QoS functions in network devices define how packets should be queued in internal buffer structures, and scheduled for transmission on the wire. It is important to note that for the most part QoS rules do nothing. They only get used when a device or link is under strain, and lacks sufficient bandwidth for all the data that wants to use it. A good way to think about QoS configuration is telling routers "what traffic to drop" when it *has* to drop something. Viewed in this way it's clear that the better solution is to build and operate networks that don't drop any packets. The simpler (and usually cheaper) option to deal with congestion is to provision more bandwidth.

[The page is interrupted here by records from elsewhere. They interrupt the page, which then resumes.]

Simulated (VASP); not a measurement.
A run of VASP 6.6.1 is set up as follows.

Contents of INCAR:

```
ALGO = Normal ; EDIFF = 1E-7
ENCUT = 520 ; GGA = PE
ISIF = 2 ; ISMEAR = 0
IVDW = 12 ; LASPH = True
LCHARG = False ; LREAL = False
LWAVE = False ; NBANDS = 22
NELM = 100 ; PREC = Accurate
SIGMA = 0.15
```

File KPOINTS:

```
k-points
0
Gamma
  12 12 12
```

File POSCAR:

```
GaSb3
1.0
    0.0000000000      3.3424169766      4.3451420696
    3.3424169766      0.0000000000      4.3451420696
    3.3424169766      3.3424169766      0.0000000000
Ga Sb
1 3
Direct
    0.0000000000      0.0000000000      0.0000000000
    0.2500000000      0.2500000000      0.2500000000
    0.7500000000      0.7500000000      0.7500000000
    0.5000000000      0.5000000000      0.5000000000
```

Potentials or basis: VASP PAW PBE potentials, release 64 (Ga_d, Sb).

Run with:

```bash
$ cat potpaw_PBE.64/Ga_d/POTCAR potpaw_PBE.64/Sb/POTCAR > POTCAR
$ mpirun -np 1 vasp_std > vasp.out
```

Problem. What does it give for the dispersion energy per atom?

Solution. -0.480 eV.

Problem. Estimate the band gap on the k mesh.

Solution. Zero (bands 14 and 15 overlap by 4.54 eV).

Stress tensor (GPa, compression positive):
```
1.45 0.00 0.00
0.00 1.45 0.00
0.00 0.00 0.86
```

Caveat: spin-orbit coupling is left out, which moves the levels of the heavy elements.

Configuring QoS still makes sense, however, to deal with exceptional circumstances that might arise from time to time. That could be due to irregular traffic flows (sudden changes in application behavior, fault scenarios that reduce capacity, or potentially even denial-of-service attacks). In such scenarios where packet loss cannot be avoided, it helps if the network can make intelligent decisions about what traffic is least important.

QoS in Wikimedia

Traditionally, WMF network devices have no specific QoS configuration applied. All traffic is considered "best effort", and during congestion all traffic flows are equally liable to suffer from drops. By and large this has worked well (TCP and other higher layer protocols help to balance flows). One element that has helped is the relatively low speed that servers are connected at (typically 1G), which acts as a natural limit to how much traffic a single (greedy/malfunctioning) server can send. As we are now connecting more servers at 10G and even 25G, there is increased potential for a handful of servers to generate traffic flows that swamp the core network.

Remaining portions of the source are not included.